And Why We Tell Them

I'd like to preface by saying that we say these things very honestly and authentically at times. And we say them through gritted teeth at times. 

#1 I love my job.

OK, it is true that you will see happy chipper teachers with a perma-smiles on their faces. Those people, generally under 25 years old, are possibly the exception (or they are just better at hiding it than the rest of us). But teachers are human. And nobody has a good day everyday. SO while I may love my job sometimes, there are days I want to quit, drink a bottle of wine, cry on the phone to my mom, or go to bed at 5:30 PM. Those are the days when I still grit my teeth at the coffee shop drive thru and smile and nod when the barista says, "Ooh you're a teacher? Do you just LOVE it?" And of course there are days filled with art projects and cupcakes and hugs and fun assemblies that make me remember the joy that kids bring me, and on those days I bounce around the grocery store saying hello to all the families from school instead of hiding in the health food section until my hardest student from three years ago quits screaming at his mom about Pop Tarts and puts the Mountain Dew back in the cart and they move along towards the frozen pizzas. True story. 

#2 Your kid is so smart.

Generally when I hear/say this one it's more of an agreement with a parent than a boldface lie. Mom says, "Ooh, isn't little Johnny just so smart? He really is ahead of where his sister was at this age!" (I hope you read that in the squeaky, pretentious voice I wrote it in—if not, go back and read it again melodrama style.) And I look down at his test results ad his latest classwork and I think to myself, "Well, I didn't have his sister but I bet she wasn't picking her nose and flicking it across the room during reading groups." But instead I smile sweetly and say to little Johnny's mom that he has a lot of potential to grow into and remind her that all kids progress differently, and that students who are quiet and well behaved often show the most growth over time. And of course it goes right over her head that I am gently telling her that her kid is a nightmare, and parents like her are the main reason I drink, but we both walk away with smiles on our faces. 

#3 Your kid had a great day today.

This is a lie that is almost exclusively said to parents of kids who struggle in school. These are the kids that are a constant behavior issue and the main reason for the gray that appeared in the hair of the teacher in November. Their parents pick them up at school everyday and ask for a report on their behavior from the teacher everyday at pick up. So despite the fact that teachers have 23 other kids they need to get onto the bus or into the correct carpool, teachers stop to talk to the parent. And the parent is doing their best to follow through with consequences at home, and control the baby and toddler while they talk to the teacher and they are both so tired of having this conversation and nothing ever changing. So sometimes, just to change it up, teacher says, "She had a great day today!" Which really just means that instead of interrupting EVERY time she spoke, it was only every other time. Or instead of screaming the "F" word, he just screamed "butt" over and over again. Great is relative. Your kid did not magically become a model student over night. More likely, his saint of a teacher actually got enough sleep last night and was more well equipped for the shenanigans today. So take your kid out for ice cream, or buy the new Lego set! Because its important to follow through with promises, but please don't be surprised tomorrow when the teacher just can't quite muster the energy to smile as she explains how your kid called her a butt-munching-ass-face in the middle of the math lesson she worked so hard on. 

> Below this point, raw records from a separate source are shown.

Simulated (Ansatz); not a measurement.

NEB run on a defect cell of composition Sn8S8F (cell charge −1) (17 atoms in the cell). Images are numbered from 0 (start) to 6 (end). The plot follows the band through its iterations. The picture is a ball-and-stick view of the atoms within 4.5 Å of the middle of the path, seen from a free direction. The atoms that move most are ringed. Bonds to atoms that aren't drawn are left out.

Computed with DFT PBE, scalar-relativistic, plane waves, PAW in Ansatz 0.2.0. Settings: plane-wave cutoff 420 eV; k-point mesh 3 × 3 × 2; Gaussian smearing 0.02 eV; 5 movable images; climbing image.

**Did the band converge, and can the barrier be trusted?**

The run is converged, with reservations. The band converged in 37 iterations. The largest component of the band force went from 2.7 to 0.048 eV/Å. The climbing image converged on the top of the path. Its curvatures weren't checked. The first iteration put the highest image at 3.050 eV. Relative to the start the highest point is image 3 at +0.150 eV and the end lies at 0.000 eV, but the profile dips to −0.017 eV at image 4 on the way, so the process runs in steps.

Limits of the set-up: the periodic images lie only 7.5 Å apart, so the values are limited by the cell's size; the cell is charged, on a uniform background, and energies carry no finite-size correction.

#4 I don't have a favorite student.

Obviously, I would never tell a student or a parent that I have favorites. But, let's be honest, we all do. Sometimes that favorite student changes day to day or week to week. But teachers are human, remember? We covered that earlier. And humans are drawn or repelled from each other depending on personalities. Teachers have to like a classroom full of students with all different personalities. And just like you don't like every single person you work with, it is impossible for every single teacher to like every single student. That said, a good teacher does a damn good job pretending. It is usually the students who get under my skin the most who end up liking me the most. I go out of my way to be extra specially kind and considerate of those students because I know that if I don't that we will end up butting heads and nobody wants that. And while I truly love all of my students, I have a special place in my heart for those select few who are really wonderful people, not just students. And yes, those kids are my favorites every year. 

#5 Standardized testing works.

There are so many iterations on this lie. Basically what it comes down to is this: In most cases teachers do not get to choose what to teach. It is chosen by their building or district administration. We are told that we must teach the curriculum, or to the standards, or to the test, etc. And while this gives teachers a guide and a way to create equity from class to class it can also be very limiting. And while I would love to big projects, art activities and science experiments, my curriculum says that I need to spend yet another week on "Make Way for Ducklings" even though I have the text memorized and my students are bored to death with it. And, in part because we have to teach to majority of students rather than the outliers there are always going to be students who are bored, and students who are confused. Great teachers mitigate this the best they can. But nobody loves standardized testing. Did you know that you can opt your kid out? Yeah. They don't tell you that. 

Teachers are charged with the education of small humans, but we often end up teaching them a lot more than academics. The kids in our classes become our children and we are fiercely protective of them. The lies we tell are not to hurt or harm, but rather serve and protect. 

What other lies have you told your students or their parents?